Monday, March 31, 2014

The Debt Cycle and how to use it wisely.

Having lived through five economic cycles during our adult life we find each one to some extent resembles the other.  There is the build up where business is going well and the animal spirits reach a apex. Greed trumps fear and people borrow heavily to take advantage of increased opportunity, interest rates rise due to demand and debt is high.  Then the recession occurs and almost all of a sudden fear trumps greed and interest rates tumble due to the lack of borrowing and lack of business activity.  One thing to remember in a business boom is "risk happens fast." 

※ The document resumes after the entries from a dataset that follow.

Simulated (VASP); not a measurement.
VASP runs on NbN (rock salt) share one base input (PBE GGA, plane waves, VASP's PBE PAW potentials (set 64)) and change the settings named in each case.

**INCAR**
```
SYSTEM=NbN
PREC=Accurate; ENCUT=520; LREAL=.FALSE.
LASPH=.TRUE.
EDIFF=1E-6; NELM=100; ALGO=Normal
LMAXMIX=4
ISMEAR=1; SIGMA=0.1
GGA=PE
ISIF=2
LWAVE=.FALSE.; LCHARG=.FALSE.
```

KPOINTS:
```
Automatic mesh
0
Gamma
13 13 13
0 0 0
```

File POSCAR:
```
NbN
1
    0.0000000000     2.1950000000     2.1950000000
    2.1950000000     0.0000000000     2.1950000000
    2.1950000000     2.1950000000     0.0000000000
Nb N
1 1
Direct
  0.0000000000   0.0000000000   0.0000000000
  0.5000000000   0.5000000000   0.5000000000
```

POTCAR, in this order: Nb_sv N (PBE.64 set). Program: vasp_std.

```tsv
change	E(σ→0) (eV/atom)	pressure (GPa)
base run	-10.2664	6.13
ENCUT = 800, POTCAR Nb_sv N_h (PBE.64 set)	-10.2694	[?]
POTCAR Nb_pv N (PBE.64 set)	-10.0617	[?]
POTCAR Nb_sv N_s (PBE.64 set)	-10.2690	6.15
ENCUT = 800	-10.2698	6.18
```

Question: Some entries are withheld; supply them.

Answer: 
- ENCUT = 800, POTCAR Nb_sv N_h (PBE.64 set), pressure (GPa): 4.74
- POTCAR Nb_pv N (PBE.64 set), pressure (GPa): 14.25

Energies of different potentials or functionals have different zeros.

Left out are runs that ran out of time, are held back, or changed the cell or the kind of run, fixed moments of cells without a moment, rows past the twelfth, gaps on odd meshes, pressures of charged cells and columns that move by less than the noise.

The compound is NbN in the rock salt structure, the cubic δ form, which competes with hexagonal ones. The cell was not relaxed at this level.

One of the most important parts of the business cycle is the borrowing cycle.  High interest rates mean increased borrowing, and low interest rates mean decreased borrowing.   However smart investors and the most successful investors understand one takes advantage of the moments where there is the proverbial "blood in the streets."  When others are running from borrowing, smart investors take advantage of low rates and borrow money.  

Right now debt, or the fear of debt, is making the idea of borrowing supposedly not smart. But in truth right now is a great time to borrow money. Borrow to invest in income producing assets not consumer purchases.  Interest rates are still low and likely to stay that way for at least another year.  So experienced companies, long term thinking corporations, and smart individuals are taking advantage of this generational low interest rate moment and borrowing money. Much of this borrowing up to now has been corporations refinancing debt from higher rates to long term low rates.  Helping them with profits long term.  Some individuals have been buying homes and locking in sub 5% rates too. Simply put the experienced and the smart see this as an opportunity and not a time to be fearful. Note much of this borrowing is for good capital investment that can appreciate in value , not consumer spending which loses value. 

The best way to view this is to do exactly what the crowd is not doing, borrow when rates are low and lend when rates are high.   The best ways for the individual to take advantage of the high point in the cycle is to buy high grade corporate bonds, good quality municipal bonds, and even some long term US treasury bonds and leave stocks.  When the business cycle goes down and business activity pulls down interest rates the bonds you earlier bought will have appreciated in capital value and that is the time to sell.  Sell the bonds and use and borrow money for stocks and capital investments of course. 

One final note during this business cycle the Federal Reserve has been quite active in holding down rates for a longer period. So caution is wise as to how quick rates move upward and how much this round.